West Papua

The western part of the island of New Guinea had been a part of the Dutch East Indies. When this became independent as Indonesia, in the late 1940s, Netherlands New Guinea remained in Dutch hands.

While Indonesia laid claim to the territory, the Dutch instead envisaged giving it eventual independence. However, in the face of mounting pressure from Indonesia, in 1962 the Dutch government agreed to hand it over to UN administration with an understanding that this would pave the way for it to be passed to Indonesian rule pending a referendum on its future.

In 1965, following the handover to Indonesia, the Free Papuan Movement was established to secure the territory’s independence. Then, four years later, in 1969, the referendum that had been promised was held.

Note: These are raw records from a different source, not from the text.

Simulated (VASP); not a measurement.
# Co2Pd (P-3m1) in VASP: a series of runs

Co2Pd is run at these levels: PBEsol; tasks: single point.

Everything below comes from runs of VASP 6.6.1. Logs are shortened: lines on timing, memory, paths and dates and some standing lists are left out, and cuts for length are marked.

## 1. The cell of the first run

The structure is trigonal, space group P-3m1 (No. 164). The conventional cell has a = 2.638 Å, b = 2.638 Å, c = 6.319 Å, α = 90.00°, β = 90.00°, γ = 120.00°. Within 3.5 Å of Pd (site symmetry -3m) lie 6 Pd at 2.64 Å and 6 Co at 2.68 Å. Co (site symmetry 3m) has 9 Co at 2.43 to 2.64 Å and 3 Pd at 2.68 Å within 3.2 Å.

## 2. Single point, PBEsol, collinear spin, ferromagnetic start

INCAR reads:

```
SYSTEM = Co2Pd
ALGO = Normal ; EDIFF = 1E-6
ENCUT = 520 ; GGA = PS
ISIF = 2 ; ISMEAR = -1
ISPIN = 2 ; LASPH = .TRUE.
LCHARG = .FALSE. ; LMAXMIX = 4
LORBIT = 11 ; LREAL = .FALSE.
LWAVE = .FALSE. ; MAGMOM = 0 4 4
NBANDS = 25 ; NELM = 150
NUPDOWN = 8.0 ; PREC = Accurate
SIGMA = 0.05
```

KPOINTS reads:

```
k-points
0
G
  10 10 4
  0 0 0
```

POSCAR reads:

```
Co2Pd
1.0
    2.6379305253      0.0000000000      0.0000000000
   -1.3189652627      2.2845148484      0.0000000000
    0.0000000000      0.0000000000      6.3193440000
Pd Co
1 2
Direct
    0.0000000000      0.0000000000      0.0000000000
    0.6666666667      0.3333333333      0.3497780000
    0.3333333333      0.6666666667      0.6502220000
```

But rather than allow a popular vote, Indonesia instead hand-picked over a thousand elders, who decided unanimously to keep the territory as part of Indonesia. In the decades since then, the conflict in West Papua has continued.

However, very little is known about the actual situation on the ground as Indonesia forbids foreign journalists from entering the territory. That said, there have been allegations of large numbers of deaths and widespread human rights abuses.

Moreover, there also appears to have been an escalation in fighting in the past few years. Although West Papua has been regularly raised at the UN General Assembly by various Pacific states, Indonesia insists that its sovereignty is not up for debate.